Essential New Music: Mdou Moctar’s “Afrique Victime”

Afrique Victime captures Nigerien guitarist/singer Mdou Moctar at moment of transition. Having built a substantial audience on the strength of his band’s incendiary lives shows, he looks forward with ambition to using that platform to make some statements. He also looks back, acknowledging past personal phases and musical heroes. 

Moctar grew up in Agadez, Niger, where he pursued musical interests against his family’s wishes. He attained anonymous regional stardom in 2008, when his early, electronic recordings swept through the desert, passing from one cellphone to the next without accompanying data. It was picked up by the Sahel Sounds label and, under the place-holding title “Autotune,” released on the compilation Music From Saharan Cellphones. Moctar’s subsequent recordings encompassed acoustic and electric guitar settings, and when he finally started touring the U.S. in 2017, his quartet wowed crowds with an attack that merged a bluesy, Sahel desert sound with loads of unabashed shredding.

2019’s Ilana (The Creator), which was mostly recorded on a tour stop in Detroit, captured the live band’s sound. Afrique Victime, Moctar’s first album for Matador, builds upon it, retaining the bold, virtuosic guitar leads, loping beats and impassioned Tamashek (the Tuareg language) singing. But Afrique Victime doesn’t just bring the boogie. The album’s production is denser, with massed backing vocals, electronic effects and field recordings woven into the basic quartet’s tracks. It’s also more varied, with acoustic episodes that acknowledge Moctar’s earliest playing experiences and over-the-top electronic percussion that recalls both his first recordings and the music of an early inspiration, Abdallah Ag Oumbadougou, who died in January 2020. Afrique Victime is a rich recording that doesn’t give up all of its secrets after a couple spins. 

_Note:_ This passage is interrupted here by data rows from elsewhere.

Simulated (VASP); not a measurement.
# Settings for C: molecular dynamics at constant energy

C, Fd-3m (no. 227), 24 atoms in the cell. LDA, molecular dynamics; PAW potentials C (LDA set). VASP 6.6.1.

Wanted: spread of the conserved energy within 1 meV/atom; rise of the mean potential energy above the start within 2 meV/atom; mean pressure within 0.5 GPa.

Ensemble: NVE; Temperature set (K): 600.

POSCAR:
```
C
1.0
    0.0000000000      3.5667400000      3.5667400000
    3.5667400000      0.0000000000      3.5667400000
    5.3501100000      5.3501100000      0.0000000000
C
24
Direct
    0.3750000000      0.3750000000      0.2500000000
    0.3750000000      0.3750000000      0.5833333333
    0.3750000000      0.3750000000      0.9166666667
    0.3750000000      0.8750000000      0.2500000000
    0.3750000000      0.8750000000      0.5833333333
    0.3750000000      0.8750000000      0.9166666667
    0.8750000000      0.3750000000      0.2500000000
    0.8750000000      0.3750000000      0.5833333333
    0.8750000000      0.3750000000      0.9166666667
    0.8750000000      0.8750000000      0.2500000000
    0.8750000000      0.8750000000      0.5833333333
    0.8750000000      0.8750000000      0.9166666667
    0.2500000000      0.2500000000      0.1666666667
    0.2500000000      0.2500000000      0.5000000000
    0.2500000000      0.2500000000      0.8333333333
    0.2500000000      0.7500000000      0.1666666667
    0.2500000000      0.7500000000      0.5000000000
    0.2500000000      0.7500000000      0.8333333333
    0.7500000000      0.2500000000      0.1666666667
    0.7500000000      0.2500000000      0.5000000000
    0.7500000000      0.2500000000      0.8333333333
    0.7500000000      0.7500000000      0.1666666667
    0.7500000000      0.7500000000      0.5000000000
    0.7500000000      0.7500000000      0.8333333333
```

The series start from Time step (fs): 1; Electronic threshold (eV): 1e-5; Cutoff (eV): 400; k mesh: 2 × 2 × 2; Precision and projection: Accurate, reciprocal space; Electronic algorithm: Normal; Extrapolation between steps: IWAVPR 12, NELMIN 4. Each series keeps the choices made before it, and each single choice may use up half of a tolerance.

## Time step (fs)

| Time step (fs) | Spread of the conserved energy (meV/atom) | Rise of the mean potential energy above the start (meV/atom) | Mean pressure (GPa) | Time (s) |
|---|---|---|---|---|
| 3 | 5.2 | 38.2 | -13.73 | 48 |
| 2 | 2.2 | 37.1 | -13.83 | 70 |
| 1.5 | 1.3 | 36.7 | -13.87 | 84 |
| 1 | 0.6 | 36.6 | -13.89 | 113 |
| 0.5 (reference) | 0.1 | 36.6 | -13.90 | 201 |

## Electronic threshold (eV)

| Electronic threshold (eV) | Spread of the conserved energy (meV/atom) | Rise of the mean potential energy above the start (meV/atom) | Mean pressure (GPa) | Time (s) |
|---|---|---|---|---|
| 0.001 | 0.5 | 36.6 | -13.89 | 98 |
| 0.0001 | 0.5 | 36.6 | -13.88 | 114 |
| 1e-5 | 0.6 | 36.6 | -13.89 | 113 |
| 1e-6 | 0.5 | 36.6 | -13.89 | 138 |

Moctar continues to sing mainly in Tamashek, with a little French mixed in, but if you get ahold of the lyrics, you’ll find that while some of the issues he addresses are local, he’s talking to the world. The Sahel has been the site of cultural and military conflict in recent times. When Moctar speaks back against the politics of exploitation and basic human intolerance that have made his neck of the proverbial woods a rough place to live, he connects it to broader patterns that afflict all of Africa—and the rest of the world. By linking the regional to the universal, Moctar has come up with an album with broad potential appeal and an undiluted impact.